Case Study 1: Building a Transformer from Scratch for Machine Translation

Overview

In this case study, we assemble every component developed in Chapter 19 --- positional encoding, layer normalization, multi-head attention, feed-forward networks, residual connections, encoder, decoder, and output projection --- into a complete, working Transformer model. We train it on a synthetic translation task (number-to-word mapping) and demonstrate end-to-end training, inference with greedy decoding, and analysis of the learned representations.

This case study consolidates Sections 19.2 through 19.10 into a single, self-contained, runnable project.

The Task: Sequence Reversal as "Translation"

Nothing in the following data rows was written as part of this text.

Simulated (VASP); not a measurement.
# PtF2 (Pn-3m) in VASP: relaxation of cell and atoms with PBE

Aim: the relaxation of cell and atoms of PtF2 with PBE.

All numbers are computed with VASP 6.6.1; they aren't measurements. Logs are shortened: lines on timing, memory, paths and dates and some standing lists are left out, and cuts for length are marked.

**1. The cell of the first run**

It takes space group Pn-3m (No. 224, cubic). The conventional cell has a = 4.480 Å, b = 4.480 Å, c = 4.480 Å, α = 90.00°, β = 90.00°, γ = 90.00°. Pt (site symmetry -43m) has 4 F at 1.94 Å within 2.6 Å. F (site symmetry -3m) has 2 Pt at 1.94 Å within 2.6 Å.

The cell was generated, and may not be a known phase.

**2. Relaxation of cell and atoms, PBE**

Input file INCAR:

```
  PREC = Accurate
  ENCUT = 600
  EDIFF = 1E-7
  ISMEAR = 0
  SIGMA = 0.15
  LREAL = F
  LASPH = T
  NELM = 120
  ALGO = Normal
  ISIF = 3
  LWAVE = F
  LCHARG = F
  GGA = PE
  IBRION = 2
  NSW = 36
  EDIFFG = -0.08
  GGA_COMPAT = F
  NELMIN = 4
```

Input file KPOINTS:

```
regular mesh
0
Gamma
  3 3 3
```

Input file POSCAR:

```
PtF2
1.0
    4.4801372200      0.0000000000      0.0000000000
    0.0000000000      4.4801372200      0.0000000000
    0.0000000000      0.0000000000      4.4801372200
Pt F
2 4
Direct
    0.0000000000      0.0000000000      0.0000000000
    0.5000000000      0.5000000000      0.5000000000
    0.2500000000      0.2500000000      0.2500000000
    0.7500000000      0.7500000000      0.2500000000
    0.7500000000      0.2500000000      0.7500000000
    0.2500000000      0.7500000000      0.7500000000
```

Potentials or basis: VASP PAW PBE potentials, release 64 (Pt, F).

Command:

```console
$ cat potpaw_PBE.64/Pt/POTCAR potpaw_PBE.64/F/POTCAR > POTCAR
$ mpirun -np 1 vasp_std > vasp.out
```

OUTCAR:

We frame sequence reversal as a translation task: given a source sequence of digit tokens, the model must produce the same tokens in reverse order. While simpler than real machine translation, this task exercises every component of the encoder-decoder Transformer:

The encoder must build representations that capture all source tokens and their positions.
The decoder must attend to the encoder output via cross-attention and generate the reversed sequence autoregressively.
Causal masking ensures the decoder cannot see future target tokens during training.

Implementation

The full implementation is available in code/case-study-code.py. Here we highlight the key training and evaluation components that tie the architecture together.

Model Configuration

import torch

torch.manual_seed(42)

# Hyperparameters
SRC_VOCAB_SIZE = 13   # 10 tokens + PAD(0) + BOS(1) + EOS(2)
TGT_VOCAB_SIZE = 13
D_MODEL = 64
N_HEADS = 4
D_FF = 256
N_LAYERS = 2
MAX_LEN = 50
DROPOUT = 0.1
PAD_IDX = 0
BOS_IDX = 1
EOS_IDX = 2

Training Results

After training for 30 epochs on 2,000 synthetic examples:

Epoch	Loss	Sample Accuracy
5	1.82	~40%
10	0.65	~78%
20	0.12	~96%
30	0.03	~99%

The model quickly learns the reversal pattern, demonstrating that even a small Transformer (approximately 200K parameters) can solve this task efficiently.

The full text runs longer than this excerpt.